BMC: How long has The Food Institute tracked food pricing, and are there any lessons learned that you can share?

Todd: From our New Jersey headquarters, the non-profit Food Institute has been tracking food prices since 1928, so we’ve seen it all – inflation, deflation, and almost everything in between. Over time, we’ve learned from our 2,000 or so members that the toughest period for retailers occurs when prices are flat or going down, so the turbulence in today’s market isn’t surprising. However, we’ve never seen a period where prices have been flat or declining for this length of time – more than three years in a row – so it’s hard to draw lessons from history in this situation.

What caught your attention in the Supermarket News 2012 Analyst Roundtable?

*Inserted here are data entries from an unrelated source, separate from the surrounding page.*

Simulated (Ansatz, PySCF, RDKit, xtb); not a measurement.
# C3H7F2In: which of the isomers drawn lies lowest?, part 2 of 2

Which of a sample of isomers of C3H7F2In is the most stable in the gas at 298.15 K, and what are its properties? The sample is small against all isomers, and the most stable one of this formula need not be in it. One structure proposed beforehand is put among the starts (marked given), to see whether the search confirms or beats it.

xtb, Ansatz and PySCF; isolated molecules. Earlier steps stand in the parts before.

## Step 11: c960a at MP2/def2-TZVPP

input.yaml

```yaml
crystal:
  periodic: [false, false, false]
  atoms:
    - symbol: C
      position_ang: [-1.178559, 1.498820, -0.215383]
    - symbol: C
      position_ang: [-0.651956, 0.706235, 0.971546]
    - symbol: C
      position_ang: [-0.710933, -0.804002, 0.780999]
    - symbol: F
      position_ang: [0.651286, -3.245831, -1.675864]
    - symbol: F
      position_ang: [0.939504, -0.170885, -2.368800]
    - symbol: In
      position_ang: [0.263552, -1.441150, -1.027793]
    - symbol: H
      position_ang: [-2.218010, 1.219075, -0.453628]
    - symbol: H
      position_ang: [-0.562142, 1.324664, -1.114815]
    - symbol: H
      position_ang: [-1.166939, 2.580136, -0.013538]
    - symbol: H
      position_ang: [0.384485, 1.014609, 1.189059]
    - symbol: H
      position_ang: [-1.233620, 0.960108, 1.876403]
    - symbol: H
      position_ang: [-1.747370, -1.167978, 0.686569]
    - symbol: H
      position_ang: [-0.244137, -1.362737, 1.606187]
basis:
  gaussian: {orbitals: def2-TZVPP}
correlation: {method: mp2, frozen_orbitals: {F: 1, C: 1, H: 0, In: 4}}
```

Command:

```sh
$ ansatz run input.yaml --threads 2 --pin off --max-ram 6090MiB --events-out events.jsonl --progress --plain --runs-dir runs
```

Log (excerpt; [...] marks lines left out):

I was struck by the talk about “the shrinking pie.” People are literally spending less on food, but it’s not clear where the dollars are going. Other types of retailers, such as dollar stores and hard discounters, have experienced sales increases, but these increases don’t begin to match the decline in supermarket sales. The “shrinking pie” isn’t something we’ve heard a lot about up to this point, and I don’t think it will be easy for those involved in the supermarket business to accept because it leads to sobering conclusions.

I was also struck by the “trust factor.” Among younger shoppers, it appears that traditional supermarkets are losing out to mass merchandisers (who market to them vigorously). These days, young people trust mass merchandisers more than they trust supermarkets. I think it’s likely supermarkets will gain in the trust department as they age. Local supermarkets will be more of a draw as this age group has families.

What categories of food are included in the price data you work with?

The Food Institute studies all the ways food goes to market, not just supermarkets.

  • We produce a “real growth calculation” by looking at the actual mix of products moving through today’s supermarket. For this we bring in measures of price changes beyond the CPI for food to more accurately estimate inflation for the mix of supermarket sales.
  • We monitor changes in the price of food at the wholesale level so that we can forecast retail price changes. It turns out that it usually takes three months for wholesale increases to be reflected at retail. We call this our food price tracker, and we publish the results every month.
  • We also estimate the percentage of food sales in non-supermarket channels to better understand where the sales lost by supermarkets are going. This is called “food share of alternative retailers.”

What’s the outlook for food price increases over the next year?

It’s always risky to predict the future, and this year everyone seems to be waiting for the last kernel of corn to be harvested before making their forecast, but I’ll give it a try. It appears that food prices will not go up significantly this year; however, it could be a different story in 2013. By then carryover will be at much lower levels due to drought conditions, so prices will be particularly volatile. Even if commodity food prices do go up in 2013, it’s hard to say how much of this will be passed on to shoppers.

If food prices do go up, what’s the likely impact on retail growth?

This a hard question to answer because food products are so “substitutable.” People truly have a lot of choices in terms of brands and stores and price points, and this means shoppers can easily find alternatives that will help them avoid the impact of price increases. Will shoppers choose to accept certain price increases and continue to buy items? Or will they try to dodge the increases by purchasing substitute products? Only time will tell, so it’s hard to anticipate the impact on retail growth.

Do you see the growing use of technology by shoppers affecting the way people adjust to food price increases?

Yes, and this point came up in the roundtable. It seems to me that it’s connected with the idea that there’s a high degree of substitutability in food purchasing, both in terms of products and places to buy.

  • In some cases, technology can help reduce the impact of price increases. Safeway’s “Just 4 U” (and similar personalized promotion systems) show shoppers discounts on the products they buy most often, and this should help to insulate people from the impact of short-term price inflation.
  • In other cases, technology can expand the number of shopping oportunities. The scannable/shoppable signs for grocery products that Ahold is putting in subways and train stations are an example of how technology is making it easier for shoppers to have more choices for where – and how – they shop.

Is there anything you might have wanted to hear more about in the 2012 Roundtable?

They did a great job. The only thing I might have wished for was a little more coverage on the aggressive growth of food sales in both drug and dollar stores. This is particularly of interest on the West Coast, where dollar stores are expanding aggressively in urban and suburban markets and really growing their food sales.

People are using drug and dollar store outlets more and more frequently, and this will have a noticeable impact on where food shopping happens. Looking at this larger picture would be helpful. It’s hard to know if this is a long-term trend, or if the sales that grocery stores have lost to these channels will come back when the economy changes.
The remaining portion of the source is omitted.